Viewpoint: Did NPR miss a teachable moment?

Anyone who knows me will tell you: I LOVE NPR! I am one of those folks they talk about. The one who is always citing some tidbit of information or trivia – which can be heard only on NPR – in my conversations, speeches and my writing. But these days, when we are having so many in-depth discussions on the harm words can cause in response to recent bullying deaths, NPR missed a teachable moment that could have taken this conversation right to the root of the problem – fear based biases.
In case you missed it, Juan Williams, who was a news analyst on NPR, said in an interview on Fox News Channel's "O'Reilly Factor," that when he is on a plane, people in "Muslim garb" make him nervous. NPR promptly fired Mr. Williams, saying the comments were "inconsistent with our editorial standards and practices." Were they right in firing him? Well, as not just a listener, but one who contributes to two public radio stations, I have to cry "FOUL!"
In a statement Williams said, "My words were not a bigoted statement" and quite frankly I agree with him. Is he wrong in having these feelings? ABSOLUTELY! But let's be real, Williams said something probably millions of Americans have thought or said since the 911 attacks. But his comments are no different from the folks, not all white or women, who clutch their valuables to their chest when they see young, saggy-panted African American youth come their way. It is no different from parents who gather up their children and run out of public bathrooms if a trans-person walks in. It is no different from folks who see a Latino man or woman and assume they are illegal immigrants. And it is no different than the white sales clerk who followed me around a store recently lest I steal something.

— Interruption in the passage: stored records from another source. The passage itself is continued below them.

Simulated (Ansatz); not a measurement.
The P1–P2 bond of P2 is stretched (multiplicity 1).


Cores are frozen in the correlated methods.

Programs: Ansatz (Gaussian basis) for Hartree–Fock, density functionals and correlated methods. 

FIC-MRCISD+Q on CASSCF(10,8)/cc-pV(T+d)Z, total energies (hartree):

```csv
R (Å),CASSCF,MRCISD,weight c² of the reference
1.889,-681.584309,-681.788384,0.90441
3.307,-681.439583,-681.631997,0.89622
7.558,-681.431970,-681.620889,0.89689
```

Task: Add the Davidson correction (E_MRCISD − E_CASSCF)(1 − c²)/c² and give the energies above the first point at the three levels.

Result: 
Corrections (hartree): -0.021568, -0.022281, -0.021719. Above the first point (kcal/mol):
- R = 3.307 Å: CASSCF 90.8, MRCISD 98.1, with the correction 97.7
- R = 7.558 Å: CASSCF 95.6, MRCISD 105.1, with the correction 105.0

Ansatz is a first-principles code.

Unfortunately, we all harbor secret suspicions and biases that we consciously or unconsciously act upon, sending the wrong message to society and especially to youth. Do we think little Johnny or Jane learned the biases of fear and hatred that often lead to bullying and/or suicide out of the blue? They learned them from us.
Firing Juan Williams will not stop these biases, but it can provide teachable moments which can lift us all up. Isn't it time we come out of the closet and talk about what screws us up as a people?
Take hair for instance. To this day African American women and girls still struggle against the stigma of having "bad hair." Now that more women are wearing their hair natural, in dreadlocks, twists, braids, etc. one would think little black girls would be free of hair hang-ups. We don't talk in depth about the history of our hair, why we have different textures or why long, straight hair is ingrained in our historical memory as somehow the "good hair." We don't talk about it because it might take us to unpleasant realities – slavery, white oppression, discrimination – that affect us even today in our post racial society.
But some things just won't go away. Sesame Street writer and puppeteer Joey Mazzarino, who has an adopted African American daughter, noticed she did not embrace her hair. After talking to their daughter and seeing Chris Rock's film "Good Hair," he came out with a new muppet that loves what she's got on top – her black, kinky, braided, dreadlocked hair. And what about homophobia? Our young people are dying because they are gay or perceived to be gay. Little girls wear dresses and play with dolls. Boys wear pants and play with trucks and woe-be-tide the child that strays to far from the norm.
We tell our youth that "It Gets Better," but we don't want to talk about homophobia, our sexuality, our fears. One courageous family is bringing it to the forefront. "My Princess Boy" chronicles the real life of a family having a beautiful 5 year-old son/brother, Dyson, who loves to play dress up; who isn't interested in boy's clothes and loves his pretty girl clothes. With the support of family, teachers and friends, the Kidodavis family is not just changing hearts and minds, but showing the world what it takes for it to get better.
Right or wrong, the media have a bully pulpit that can change hearts, minds and influence society. Sorry NPR, but you took the too politically correct response of dismissal rather than talk about why we fear. I expected better from you.